A pro-American activist in Georgia has won a critical battle against the leftist Southern Poverty Law Center (SPLC) for labeling his group an “anti-immigrant hate group” in 2018.
The Daily Signal reports that the SPLC asked for a dismissal of activist D.A. King’s defamation suit against them, which a federal judge denied Friday.
“I’m going to get discovery on the SPLC [email records] and I can’t get the grin off my face,” King told Breitbart News, adding, “I would expect to find their internal discussion about ‘How can we frame him as a hate group after we told the Associated Press [in 2011] that he wasn’t?'”
King founded the Dustin Inman Society in Georgia to fight back against the establishment’s welcome for illegal migration. He has a long record of defeating business lobbies — and the SPLC — as they push for legislation that helps illegal migration. This year, for example, he blocked several bills in the state Capitol that would have allowed illegal migrants to get taxpayer grants and school aid needed by young Americans.
He is suing the SPLC over the hate group claim, and is seeking damages plus “an apology, public apology or retraction.”
He is raising the funds needed to review the so-far hidden emails.
In 2011, the very wealthy SPLC declined to classify his work as hateful towards migrants “because he is fighting, working on his legislation through the political process,” according to the lawsuit.
But the SPLC reversed its claim in 2018, King said:
We’ll fast forward to the spring of March 2018 when they go down there in the Georgia capitol and register as lobbyists and go to committees and testify against the passage of bills that I drafted. Well, days before they registered to lobby, they came out with their “Hate Map” and on it is D.A. King and the Dustin Inland society is an “anti-immigrant hate group.”

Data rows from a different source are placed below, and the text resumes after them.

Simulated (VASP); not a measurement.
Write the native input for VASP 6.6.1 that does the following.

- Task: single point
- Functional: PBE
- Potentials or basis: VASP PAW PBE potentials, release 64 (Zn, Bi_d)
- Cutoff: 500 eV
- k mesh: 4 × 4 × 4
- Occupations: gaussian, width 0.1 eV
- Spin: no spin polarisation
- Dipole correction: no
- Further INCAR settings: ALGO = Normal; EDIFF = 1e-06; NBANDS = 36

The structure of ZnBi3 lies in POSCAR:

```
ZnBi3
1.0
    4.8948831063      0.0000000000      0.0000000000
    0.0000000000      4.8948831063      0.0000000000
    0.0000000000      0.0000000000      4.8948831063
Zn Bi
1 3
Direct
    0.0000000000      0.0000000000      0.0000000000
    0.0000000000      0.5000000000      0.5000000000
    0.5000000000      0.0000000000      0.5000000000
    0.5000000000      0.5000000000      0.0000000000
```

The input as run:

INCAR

Being against illegal immigration is not being against [legal] immigration, or being against [personal or individual] immigrants.
“The SPLC has classified us as an ‘anti-immigrant hate group’ — that came as quite a shock to the immigrants on my [group’s] board and in my family,” he added.
Many media outlets and advocacy groups carelessly — or deliberately — use the same mental somersault to stigmatize Americans who favor pro-American policies.
The SPLC’s claim has damaged him, King said:
Clearly, the intent was to drive legislators away from me. [The “hate” claim] gives them an excuse to not go near me or the immigration issue. Nobody wants to be called an anti-immigrant racist hater, and if they’re cowards, they’ll go to great lengths to not be called that.
The SPLC made the mistake of thinking that political opposition to a policy is the same as hating a person or group, he said:
They got trapped in their own little goop bubble. They were successful in telling other leftists that if you’re against illegal immigration … you’re anti-immigrant.
But when you tell somebody — “I’m not anti-immigrant as you charge. I have immigrants on my board [and] immigrant donors. My adopted sister is an immigrant. There’s a bazillion examples of newspaper articles and opinion pages where I have described … that I’m against illegal immigration” — [the left just responds] “It doesn’t matter — you’re anti-immigrant.”
Well, they got away with that for so long internally in their leftist bubble that they thought they could do it in public. And now, if it gets to a courtroom, we can go in front of a jury in Montgomery, Alabama, and explain this to them or ask the judge to make a decision.
The SPLC has long been criticized by mainstream activists, partly because its reports have spurred at least one murderous attack on a conservative group.
The Daily Signal reported on April 4:
The SPLC took the program it used to monitor the Ku Klux Klan—the Intelligence Project—and weaponized it against conservatives and Christians, branding them “hate groups” in an effort to raise money and demonize its ideological opponents. The SPLC has an endowment of more than $500 million and bank accounts in the Cayman Islands. Amid a racial discrimination and sexual harassment scandal in 2019 that led the SPLC to fire its co-founder, a former employee came forward, calling the “hate” accusations a “highly profitable scam.”
“I can hardly keep my feet on the ground I’m so happy,” King said, adding, “I’m going to go into discovery with the SPL freaking C!”
The case is King v. Southern Poverty Law Center, No. 2:22-CV-207-WKW, in the U.S. District Court for the Middle District of Alabama.